As market fundamentalism is falling out of favour, especially among the young, socialist ideas are gaining traction, writes Des Freedman
A spectre is haunting the US, and conservatives are worried. A new study from the admirably impartially named Victims of Communism Memorial Fund has found that 50% of US millennials would prefer to live in a communist or socialist system, significantly more than the 42% who opted to continue living under capitalism. ‘Millennials’, ran a Fox News headline, ‘think that socialism would create a great safe space.’
Disturbingly also for the organization that commissioned the poll, Karl Marx attracts a 31% favorability rating from millennials while Lenin, the architect of the Russian Revolution whose 100th anniversary takes place this week, attracts a very respectable 23% rating. This is higher than the approval rating of millennials for the US President himself – a recent poll carried out by NBC put this figure at 21%. At least Trump is more highly regarded than Stalin who earns a mere 6% approval although the much higher ratings for Lenin than for Stalin must drive the people at Fox crazy given their penchant for throwing Marx, Lenin and Stalin into the same category of tyrants and fanatics.
Fox is especially troubled by the findings that reveal that a significant minority of Americans don’t share its fundamentalist attitude towards the First Amendment. Some 43% of millennials and 42% of all Americans think that there should be restrictions on freedom of expression in order to prevent ‘offensive speech’. Rather than seeing this as evidence, as does Fox, of a knee-jerk political correctness, it is rather a welcome rejection of a corporation-friendly interpretation of the First Amendment and a sign that Americans are seeking to protect vulnerable groups from harm.

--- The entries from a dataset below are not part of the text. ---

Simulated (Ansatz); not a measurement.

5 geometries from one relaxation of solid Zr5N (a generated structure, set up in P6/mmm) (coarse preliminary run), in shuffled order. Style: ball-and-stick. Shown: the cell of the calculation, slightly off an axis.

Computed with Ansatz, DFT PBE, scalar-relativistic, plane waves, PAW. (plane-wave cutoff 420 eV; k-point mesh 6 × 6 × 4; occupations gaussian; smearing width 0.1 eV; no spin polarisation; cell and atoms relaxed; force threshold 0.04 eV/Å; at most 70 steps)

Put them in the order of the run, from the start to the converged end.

Now you might think that this is just another bogus opinion poll or agree with the French theorist Pierre Bourdieu who argued that because of its constructed nature, ‘public opinion does not exist’. But the poll was carried out by the generally well-regarded pollsters YouGov and, more significantly, chimes with two other polls carried out in the US in the last eighteen months both of which contained similar conclusions. Gallup reported that people aged between 18 and 29 were equally sympathetic towards capitalism and socialism while Harvard’s Institute of Politics found that a majority of under-30s were hostile, rather than sympathetic, to capitalism even if the numbers supporting socialism were not quite at the same level of those backing capitalism.
How can we explain these shocking trends that, in the words of the very frustrated director of the Victims of Communism Memorial Foundation, show that ‘millennials are increasingly turning away from capitalism and toward socialism and even communism as a viable alternative’?
To be honest, given the current prospects for millennials and post-millennials, it’s a miracle that the support for capitalism is holding up at all.
Student debt, something that their predecessors barely had to confront, now stands at $1. 4 trillion with the average millennial owing around $30,000. This is a generation that is increasingly priced out of affordable housing and is facing a slump in wages, the lowest since 1980. According to the New York Times, millennials ‘are faced with a slow economy, high unemployment, stagnant wages and student loans that constrict their ability both to maintain a reasonable lifestyle and to save for the future.’ And yet they still have the audacity to reject capitalism and to consider alternatives.
Not surprisingly, they are also the generation most likely to express dissatisfaction with the electoral system and turned to Bernie Sanders in the 2016 presidential election in huge numbers with 56% having a positive view of Sanders as compared to only 38% for Clinton and 22% for Donald Trump.
Millennials aren’t alone, however, in having real doubts about the fairness of US society. The YouGov poll shows that ‘concerns about inequality are prevalent’ across the board. While 53% of millennials believe that the US economic system ‘works against me’, 48% of all Americans believe this to be true. Less than one-third of those polled think that the rich pay enough tax while nearly half want to see higher taxes for the rich with 37% arguing for a ‘complete change to our economic system’.
The conditions are ripe, therefore, for the sympathy to be turned into concrete support for socialist ideas. Naturally this will require the development of popular socialist organisations, a phenomena which – despite the bump provided by the horror of the Trump presidency – is taking place painfully slowly. The biggest socialist organization, Democratic Socialists of America, has some 30,000 members while the Sanders campaign has fragmented into different constitutive parts of the Democrats.
The message is clear, however, that socialist ideas are gaining traction as market fundamentalism has burnt its bridges especially with the young.
Millennials (and everyone else): you increasingly have nothing to lose but your debt. And a world to win.